MarketEventKind values: OrderPlaced, OrderCanceled, OrderAmended, OrderFilled, QuoteUpdate, TradeTape, BookSnapshot.

The actor_id is set only when the venue exposes counterparty identity. On Polymarket (wallets), Hyperliquid (wallets on L3), actor_id is populated. On Kalshi, equities, options, it is None; actor-level detectors skip cleanly; market-level detectors (VPIN, OFI, iceberg) still fire.

AnomalyFinding

The unit of output. Every detector returns findings.

python

from horizon.flow.events import AnomalyCategory, AnomalyFinding, AnomalySeverity

finding = AnomalyFinding.make(
 detector_name="spoofing",
 category=AnomalyCategory.Spoofing,
 severity=AnomalySeverity.High,
 market_id="0xTRUMP_2024",
 venue_name="polymarket",
 actor_id="0xSpoofer",
 confidence=0.87,
 score=5000.0, # detector-native
 message="bait 5000 canceled 400ms after opposite-side aggressor",
 evidence={
 "bait_order_id": "ord_1",
 "bait_size": 5000,
 "cancel_ms": 400,
 "aggressor_order_id": "ord_2",
 "aggressor_size": 100,
 },
 citation="Lee, Eom, Park 2013. Microstructure-based Manipulation",
 related_event_ids=("evt_xxx", "evt_yyy"),
)

AnomalyCategory values (v0.1):

Spoofing, Layering, QuoteStuffing, WashTrade, MomentumIgnition, Iceberg. Manipulation patterns.
SplitOrder, ExecutionAlgoFingerprint. Not manipulation; observed execution style (useful for counterparty mapping).
HftCluster. Composite high-confidence classification.
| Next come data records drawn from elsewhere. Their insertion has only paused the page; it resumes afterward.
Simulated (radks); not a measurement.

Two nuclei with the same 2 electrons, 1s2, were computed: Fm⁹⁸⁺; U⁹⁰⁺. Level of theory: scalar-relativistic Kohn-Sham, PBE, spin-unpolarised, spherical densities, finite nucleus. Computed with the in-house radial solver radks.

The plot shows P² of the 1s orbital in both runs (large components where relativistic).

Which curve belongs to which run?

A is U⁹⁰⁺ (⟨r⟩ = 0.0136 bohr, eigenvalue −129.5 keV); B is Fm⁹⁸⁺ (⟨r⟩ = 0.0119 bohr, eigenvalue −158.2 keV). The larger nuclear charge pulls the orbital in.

AnomalySeverity values: Low, Medium, High, Critical. Drives alert thresholds and risk-integration filtering.

The citation field is required by convention: every finding must trace back to the regulatory or academic source that defined the heuristic. Compliance reviewers read this.

ActorProfile

The per-actor fingerprint. Written by ActorFeatureExtractor, persisted on a refresh interval (default every 50 events per actor).

python

from horizon.flow.events import ActorFeatures, ActorProfile

profile = ActorProfile(
 actor_id="0xabc...",
 venue_name="polymarket",
 features=ActorFeatures(
 order_to_trade_ratio=18.3,
 cancel_before_fill_rate=0.92,
 median_time_to_cancel_ms=85.0,
 maker_ratio=0.55,
 mean_order_size=1.8,
 inter_arrival_median_s=0.8,
 hawkes_branching_ratio=0.68, # self-excitation proxy
 market_entropy_bits=2.7, # entropy over markets traded
 session_hour_hist=(0.02, 0.03, ...), # 24-bucket UTC histogram
 gas_price_mode_wei=30_000_000_000, # Polymarket/Polygon fingerprint
 nonce_cadence_cv=0.15,
 event_count=1_420,
 ),
 taxonomy_probs={
 "hft": 0.67, "opportunistic": 0.21, "intermediary": 0.09,
 "small": 0.02, "fundamental_buyer": 0.005, "fundamental_seller": 0.005,
 },
 cluster_id="bcl_abc123...", # assigned by clusterer, if any
 last_updated_seq=4_512,
)

Features that can’t be computed (e.g., gas fingerprint on a non-on-chain venue) stay None rather than being imputed with zeros. The taxonomy classifier treats missing features as non-evidence and does not punish the actor for the venue’s data model.

WalletCluster

A believed-to-be-one-entity grouping of actors. Four ClusterMethod sources produce these; a Composite method reconciles conflicting assignments.

python

from horizon.flow.events import ClusterMethod, WalletCluster
from datetime import datetime, timezone

cluster = WalletCluster(
 cluster_id="wc_a1b2c3...",
 method=ClusterMethod.WalletHeuristic,
 actor_ids=("0xabc...", "0xdef...", "0xghi..."),
 confidence=0.82,
 formed_at=datetime.now(timezone.utc),
 venue_name="polymarket", # "" for cross-venue clusters
 evidence={
 "heuristic": "common_input",
 "tx_hash": "0x...",
 },
)

ClusterMethod values: Behavioral (HDBSCAN on features), Temporal (DTW / k-Shape on timings), Network (Louvain on co-trade graph), WalletHeuristic (Meiklejohn / Victor on-chain), Composite (confidence-weighted union).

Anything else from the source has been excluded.